Lacan and Anish Kapoor's Topology of the Body
Abe Geldhof
Lacan was always interested in topology, because he found in this discipline three-dimensional models for thinking about the difficult question of the bodily effects of language. Nevertheless, his focus was not always the same. As the questions that preoccupied him changed over the years, he used different figures. In his Seminar IX (1961-1962) he used the torus to explain how desire is shaped by a double lack in the confrontation between need and demand. In his Seminar X (1962-1963) he used the Möbius strip to grasp how an extracted object supports the framework of the subject’s phantasmatic reality. And later, in his study of Lol V. Stein (1965), he took the crosscap to situate the object a, as a bodily point that cannot be reflected in the mirror, and that is necessary as a support for the body image:a → i(a).

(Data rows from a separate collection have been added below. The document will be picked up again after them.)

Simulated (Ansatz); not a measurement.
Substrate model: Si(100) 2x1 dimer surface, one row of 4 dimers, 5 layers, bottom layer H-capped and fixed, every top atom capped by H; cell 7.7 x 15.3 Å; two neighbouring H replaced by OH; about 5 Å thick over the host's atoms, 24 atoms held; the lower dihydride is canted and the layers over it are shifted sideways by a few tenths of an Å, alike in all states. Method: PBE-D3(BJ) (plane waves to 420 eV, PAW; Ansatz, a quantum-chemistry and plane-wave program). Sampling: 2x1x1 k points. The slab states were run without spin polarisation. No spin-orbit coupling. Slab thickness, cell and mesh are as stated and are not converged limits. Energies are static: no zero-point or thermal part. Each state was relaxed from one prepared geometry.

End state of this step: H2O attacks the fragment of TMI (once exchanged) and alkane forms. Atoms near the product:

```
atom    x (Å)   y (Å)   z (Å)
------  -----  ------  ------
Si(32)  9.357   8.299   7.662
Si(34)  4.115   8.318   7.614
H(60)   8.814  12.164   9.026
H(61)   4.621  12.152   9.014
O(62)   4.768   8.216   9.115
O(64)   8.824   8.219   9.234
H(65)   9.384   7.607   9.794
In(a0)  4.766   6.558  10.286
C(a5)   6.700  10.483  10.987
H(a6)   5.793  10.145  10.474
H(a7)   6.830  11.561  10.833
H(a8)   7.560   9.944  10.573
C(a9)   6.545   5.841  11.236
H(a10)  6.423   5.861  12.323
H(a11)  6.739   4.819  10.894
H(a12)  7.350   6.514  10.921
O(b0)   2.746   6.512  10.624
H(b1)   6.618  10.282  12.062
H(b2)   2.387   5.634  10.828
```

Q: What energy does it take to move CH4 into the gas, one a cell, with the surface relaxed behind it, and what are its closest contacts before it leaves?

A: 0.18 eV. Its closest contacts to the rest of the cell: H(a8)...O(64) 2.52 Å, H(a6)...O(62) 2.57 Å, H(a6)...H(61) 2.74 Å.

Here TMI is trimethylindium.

This unnamable point where inside and outside invert is exactly the point that Anish Kapoor’s art challenges. This very interesting contemporary artist examines the same Lacanian theme of the topology of the body in abstract terms. Consider for example his work Descent into limbo, where he created the blackest hole as possible. “It reads not like a hole in the ground, but like a black carpet sitting on the floor. It is not an empty dark space, but a space full of darkness,”[1] he said. Or consider My Body Your Body where the border between inside and outside becomes problematic. “I’m endlessly obsessed with the question of the interior,” he said.[2] Or: “I'm not interested in self reference, I couldn’t imagine anything more horrible.”[3] His work is not about the ego, but about the impact of language on the body. Indeed, an analysis taken far enough – Anish Kapoor doesn’t make any secret of his own 25-year analysis – can create a distance from what has been one’s horror and can to a certain extent answer the question of how the body is shaped by language.